Report offers global satellite industry snapshot

July 21st, 2017, Published in Articles: EE Publishers, Articles: EngineerIT, Articles: PositionIT


The Satellite Industry Association (SIA), a trade association representing the commercial satellite industry, has recently released its State of the Satellite Report June 2017, reporting on global satellite industry data from 2016.

The report has been prepared by consultancy Bryce Space and Technology, and is based on proprietary surveys, in-depth public information, and independent analysis among other sources.

Satellite industry breakdown according to revenue ($-billion), with further detail of the ground equipment (right) and service (left) segments (December 2016). (Information: SIA/Bryce)

Fig. 1: Satellite industry breakdown according to revenue ($-billion), with further detail of the ground equipment (right) and service (left) segments (December 2016). (Information: SIA/Bryce)

The report estimates the industry to be worth $260,5-billion, with revenues predominantly coming from ground equipment ($113,4-billion) and satellite services ($127,7-billion). The remainder of revenue is made from the satellite launch industry ($5,5-billion) and satellite manufacturing ($13,9-billion). The US still dominates market share (42%) of the global satellite industry, with the non-US satellite industry growing consistently.

Within the satellite services segment, consumer services account for $104,7-billion of the $127,7-billion in revenues, while fixed services comprise 17,4-billion of this revenue, mobile services $3,6-billion, and earth observation $2-billion.
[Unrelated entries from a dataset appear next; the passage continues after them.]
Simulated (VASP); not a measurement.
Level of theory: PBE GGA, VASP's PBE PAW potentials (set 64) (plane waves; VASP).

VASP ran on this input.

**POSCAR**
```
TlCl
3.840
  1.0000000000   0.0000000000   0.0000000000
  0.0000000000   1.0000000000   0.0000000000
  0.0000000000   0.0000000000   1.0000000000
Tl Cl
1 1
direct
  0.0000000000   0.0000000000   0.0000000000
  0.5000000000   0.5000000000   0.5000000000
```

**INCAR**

Consumer services revenues for 2016 predominantly came from satellite TV ($97,7-billion), with satellite radio accounting for $5-billion in revenue and broadband for $2-billion. Both satellite radio and broadband revenues grew. Other satellite services that grew in revenue are earth observation and mobile satellite, the latter which includes revenues from the Ku and Ka-band fixed satellite service capacity.

Operational satellites by function (December 2016). (Information: SIA/Bryce)

Fig. 2: Operational satellites by function (December 2016). (Information: SIA/Bryce)

The ground equipment segment on the other hand is dominated by GNSS services, which account for $84,6-billion of revenues in this segment, with consumer equipment (satellite TV, radio and broadband) revenues making up $18,5-billion, and the remainder being network equipment (gateways, VSATs etc.) revenues valued at $10,3-billion. SIA has attributed the growth in satellite ground equipment revenues to satellite navigation and chipset sales.

According to the report, satellite manufacturing is still dominated by the US, which account for $8,9-billion of the $13,9-billion in revenue, with the remaining $5-billion comprising all other global satellite manufacturing. The majority of launch revenue ($3,3-billion), however, is attributed to non-US companies.

Of the 1459 operational satellites, 35% are commercial satellites, 19% are used for earth observation, 14% for government communication, 12% for R&D, 7% for navigation, 6% for military surveillance, 5% for science, 2% for meteorology, and the remaining 2% is divided equally between space observation and non-profit communication.

According to the report, the satellite industry makes up 77% of the space economy as a whole, with other activities accounting for another $77,6-billion of the global space economy which is estimated to be worth a total $339,8-billion.